As the song goes, the world would be nothing without a woman. On that same note, it would be nothing without a man too.
As a women’s network we often discuss – what more can we do for women?
And we aren’t the only ones sitting down to have these conversations. There are thousands of other groups out there focusing on similar issues. A couple close to home that jump to mind include Women in Technology, Women in Mining and Women in Agriculture. Thanks to the work these groups, and many like them do, the world has seen that women are more than capable of working in these male-dominated fields.
But how can we truly achieve gender equality if as a society we expect and encourage women to do a “man’s job” as well as still expecting them to do “women’s jobs” too. There needs to be an equal shift in the workforce, we can’t expect women to move to male-dominated careers if we don’t expect men to fill the gaps in the female-dominated careers.
At the moment across universities in Perth there are around 16 different undergraduate scholarships that are eligible for women only, most of these scholarships are for science and maths-based degrees. But it is against the Sex Discrimination Act to offer scholarships for men only.
The Education Department has tried to change this law many times due to the lack of male primary school teachers, but the bill is always dismissed due to there not being enough evidence that a lack of male teachers negatively effects children.
However, there are studies that show that having a male teacher is not just good for young boys but for young girls as well. We completely agree that giving children a male role model early on is vital in shaping them into the adults they will become.
In 2016, 18% of primary school teachers were male, a number that has been rapidly decreasing since the 1980’s. The Education Department tried an ad campaign in 2015 to get more men into a career in early education but unfortunately there was no increase in the number of male student enrolments.

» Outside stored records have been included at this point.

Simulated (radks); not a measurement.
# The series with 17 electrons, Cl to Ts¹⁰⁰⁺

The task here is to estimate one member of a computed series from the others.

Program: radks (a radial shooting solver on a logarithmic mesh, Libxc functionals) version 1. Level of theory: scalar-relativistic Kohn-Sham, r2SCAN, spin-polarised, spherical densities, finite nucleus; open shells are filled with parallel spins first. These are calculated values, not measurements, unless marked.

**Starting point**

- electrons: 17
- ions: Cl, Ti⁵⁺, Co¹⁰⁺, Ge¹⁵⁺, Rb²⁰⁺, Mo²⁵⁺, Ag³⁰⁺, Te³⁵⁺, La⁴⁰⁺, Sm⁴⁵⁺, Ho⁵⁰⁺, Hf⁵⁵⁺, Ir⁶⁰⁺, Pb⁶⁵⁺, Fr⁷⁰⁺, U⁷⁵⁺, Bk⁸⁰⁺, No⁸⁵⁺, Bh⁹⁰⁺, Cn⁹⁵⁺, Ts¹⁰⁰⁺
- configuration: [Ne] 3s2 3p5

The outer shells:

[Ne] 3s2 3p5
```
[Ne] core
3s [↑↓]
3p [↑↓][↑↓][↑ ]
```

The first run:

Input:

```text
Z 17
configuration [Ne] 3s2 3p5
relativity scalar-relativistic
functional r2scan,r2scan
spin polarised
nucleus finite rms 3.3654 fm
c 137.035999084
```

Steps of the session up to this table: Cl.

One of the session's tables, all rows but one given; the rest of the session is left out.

The health sector has also been concerned by the number of nurses who are male which in 2017 was sitting at 11.75%. A similar ad campaign was run in WA to get more men to study nursing, as well as the Australian College of Nursing releasing an e-book highlighting the stories of men in nursing across the country.
What is stopping men from getting into these female-dominated industries. Is it the stigma surrounding these roles and the social pressures put on men? Or is it the lower salary that is associated with these careers?
When you think of men working in education and health does your mind automatically think of principals and doctors? We already know through much research that there is a lower number of women in leadership roles, in trying to increase that number should we also focus on getting more men into these vital jobs?
Paul Sonntag is a nurse with 40 years’ experience. He was part of a recruitment team going around to schools in Western Sydney trying to get students to consider a career in nursing. As the only male in the recruitment team he decided to contact the all-boys schools and was surprised to find that not one career advisor he spoke to thought it was worthwhile for someone to speak to the students about nursing.
Not one – We challenge schools not to enforce gender stereotypes when teaching children about careers so that the next generation of the workforce is more gender diverse.